The power of yield (return)
Yield is one of the coolest, yet underused, new .NET 2.0 features that you may not be familiar with. Yes, I'm talking about a 2.0 feature - even though 3.5 just came out, it is my experience that a large number of developers have still not embraced all that 2.0 gave us. Hopefully this article will help make this powerful, yet initially confusing, feature more approachable.
Some background facts
When you "foreach" over an object (array, collection, etc), it must implement IEnumerable or IEnumerable<T> - the generic version which returns strongly typed objects (for the rest of this article, I'll just refer to IEnumerable).
All arrays, and most collections (ArrayList, List<T>) implement IEnumerable, which is why you can "foreach" over them.

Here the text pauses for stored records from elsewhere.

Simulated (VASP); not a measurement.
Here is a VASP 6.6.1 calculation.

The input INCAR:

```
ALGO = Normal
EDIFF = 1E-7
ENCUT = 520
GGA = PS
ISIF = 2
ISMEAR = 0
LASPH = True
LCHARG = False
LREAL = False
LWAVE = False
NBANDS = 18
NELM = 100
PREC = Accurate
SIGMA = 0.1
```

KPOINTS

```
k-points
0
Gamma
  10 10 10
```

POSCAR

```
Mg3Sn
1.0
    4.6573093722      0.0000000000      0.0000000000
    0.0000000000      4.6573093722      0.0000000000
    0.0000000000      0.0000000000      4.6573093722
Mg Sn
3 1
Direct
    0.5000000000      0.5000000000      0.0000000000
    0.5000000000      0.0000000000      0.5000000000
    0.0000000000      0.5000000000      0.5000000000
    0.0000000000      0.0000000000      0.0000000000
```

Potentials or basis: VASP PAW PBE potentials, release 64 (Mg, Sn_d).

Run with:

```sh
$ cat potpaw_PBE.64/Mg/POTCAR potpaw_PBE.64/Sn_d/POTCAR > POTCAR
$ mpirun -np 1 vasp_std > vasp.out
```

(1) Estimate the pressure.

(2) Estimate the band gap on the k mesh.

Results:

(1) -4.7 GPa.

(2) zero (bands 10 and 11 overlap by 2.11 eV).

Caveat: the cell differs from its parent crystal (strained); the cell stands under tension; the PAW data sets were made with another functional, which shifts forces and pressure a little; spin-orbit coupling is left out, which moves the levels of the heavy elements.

If ALL you need to do to a collection is cycle through its members - you only need to reference it as an IEnumerable. That explains why the following code is perfectly valid:
IEnumerable<int> numbers = new int[] { 1, 2, 3 }; foreach (int i in numbers) { Console.WriteLine(i); }
It is always better to depend on abstract types (interfaces, abstract base classes) rather than concrete types. This allows you to change the implementation of a method without impacting any of its callers.
Consider this example where CallingMethod gets a set of numbers from MethodBeingCalled. It really doesn't care if it gets an array or a List or whatever. It just does a foreach over it, which means it only needs the functionality exposed by the IEnumerable interface.
public void CallingMethod() { List<int> numbers = MethodBeingCalled(); foreach (int i in numbers) { Console.WriteLine(i); } } private List<int> MethodBeingCalled() { List<int> numbers = new List<int>(); numbers.AddRange(new int[] { 1, 2, 3 }); return numbers; }
The problem with the current design is that the CallingMethod declares the list of numbers List<int>. That is a specific implementation detail. If CallingMethod needed to add more numbers to the list after it was returned from MethodBeingCalled, or if individual numbers were being accessed by their index, then it would make sense to declare it as a List<T> (or better, IList<T>). But it really only needs to cycle through the numbers in order. If MethodBeingCalled wanted to change its implementation to return an int[] instead, it would have to change its signature, and CallingMethod would also have to change. However, if CallingMethod had just declared its local variable as IEnumerable<int> (because that is the only functionality it truly depends on), then it would not have to change if MethodBeingCalled changes - as long as it still returns something that implements IEnumerable<int>.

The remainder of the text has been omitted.